Parents looking to help their children with college costs have plenty of options, but it can be difficult to determine the best choice. Federal Parent PLUS loans have some of the same protections as subsidized and unsubsidized direct federal student loans, but they may come with a higher price tag than private parent loans, after fees are considered. Before making the plunge to take on debt to help your child, be sure to research all options to find the most cost-effective solution for your needs.
Generally speaking, Parent PLUS loans may be a better choice for those with lower credit scores or employees working in the public sector who could qualify for public service loan forgiveness. However, parents with strong credit and income may find much lower rates in the private loan market, especially after considering the fees associated with the federal Parent PLUS loans.
It’s also important to make sure you are in a good financial position before taking on any debt to help your child with college costs. You should focus on paying down any high interest debt you may have, and prioritize saving for retirement. Furthermore, make sure your child has exhausted their options for scholarships, grants, and federal loans before taking on debt in your own name.
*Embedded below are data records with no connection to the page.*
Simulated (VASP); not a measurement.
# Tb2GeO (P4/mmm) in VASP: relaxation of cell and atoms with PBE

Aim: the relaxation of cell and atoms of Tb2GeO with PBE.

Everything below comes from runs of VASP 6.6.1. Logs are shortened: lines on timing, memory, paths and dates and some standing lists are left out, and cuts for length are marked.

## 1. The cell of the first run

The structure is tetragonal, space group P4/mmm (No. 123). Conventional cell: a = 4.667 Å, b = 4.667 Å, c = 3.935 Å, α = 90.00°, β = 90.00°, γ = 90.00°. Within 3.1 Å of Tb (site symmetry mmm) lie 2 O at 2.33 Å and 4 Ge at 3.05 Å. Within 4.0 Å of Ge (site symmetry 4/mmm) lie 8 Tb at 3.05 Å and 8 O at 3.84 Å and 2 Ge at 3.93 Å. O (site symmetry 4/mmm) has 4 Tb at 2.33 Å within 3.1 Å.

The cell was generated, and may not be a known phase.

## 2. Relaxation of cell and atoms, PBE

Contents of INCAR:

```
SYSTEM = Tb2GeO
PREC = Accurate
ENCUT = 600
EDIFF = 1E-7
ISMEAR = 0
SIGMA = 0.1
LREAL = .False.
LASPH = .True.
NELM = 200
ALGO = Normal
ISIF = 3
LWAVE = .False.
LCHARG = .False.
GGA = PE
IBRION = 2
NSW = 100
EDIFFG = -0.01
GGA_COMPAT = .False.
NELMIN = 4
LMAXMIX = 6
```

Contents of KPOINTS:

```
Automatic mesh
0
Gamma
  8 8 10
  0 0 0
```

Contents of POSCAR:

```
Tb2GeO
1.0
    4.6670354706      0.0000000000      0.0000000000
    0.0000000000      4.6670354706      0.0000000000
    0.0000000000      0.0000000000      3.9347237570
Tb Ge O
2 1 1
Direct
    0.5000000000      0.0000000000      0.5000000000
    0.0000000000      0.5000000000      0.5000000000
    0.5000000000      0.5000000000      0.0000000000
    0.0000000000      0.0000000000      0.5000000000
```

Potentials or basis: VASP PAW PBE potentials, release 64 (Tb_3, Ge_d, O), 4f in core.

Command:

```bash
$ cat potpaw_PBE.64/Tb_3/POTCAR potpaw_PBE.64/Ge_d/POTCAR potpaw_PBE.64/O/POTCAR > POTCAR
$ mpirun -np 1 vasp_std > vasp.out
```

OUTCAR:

First things first: complete the FAFSA every year. Your child could be eligible for need-based grants or merit-based scholarships that don’t need to be repaid, and every penny counts. After your child has maxed out their options for free money, next consider subsidized and unsubsidized direct federal student loans, which come with much lower rates than federal Parent PLUS loans. These federal student loans also have more flexibility than Parent PLUS loans when it comes to repayment options.
For the 2018 – 2019 academic year, Parent PLUS loans have an interest rate of 7.60%, with a 4.248% origination fee deducted from each disbursement you receive. This fee is substantial compared to the 1.062% fee a child would pay for their subsidized or unsubsidized federal student loans. Some private loans may have no fees or lower fees for parents, so comparison shopping is key.
Parents applying for Parent PLUS loans cannot have an adverse credit history, but there are no minimum score requirements, and everyone is offered the same rates regardless of credit score. For parents with weaker credit scores, Parent PLUS loans may be the better option since their rates through a private lender may be higher, or they might not qualify. Parents who do have an adverse credit history can still qualify for Parent PLUS loans by obtaining an endorser (cosigner) on the loan and completing PLUS credit counseling. The endorser would be responsible for loan payments if you do not keep up with payments.
Parents with adverse credit are also able to obtain PLUS loans if they can demonstrate that extenuating circumstances are the cause of the adverse credit. This path would require a statement explaining the situation and any supporting documentation to back up your claim. If the appeal is granted, PLUS credit counseling will also be required.
Parents can request a deferment while their child is enrolled at least half-time and would not need to make any payments until six months after the child graduates (or drops below half-time enrollment). Deferment is not required, so any parents who do wish to make payments on the loans can begin doing so after disbursement. Starting payments immediately will reduce the total interest you pay.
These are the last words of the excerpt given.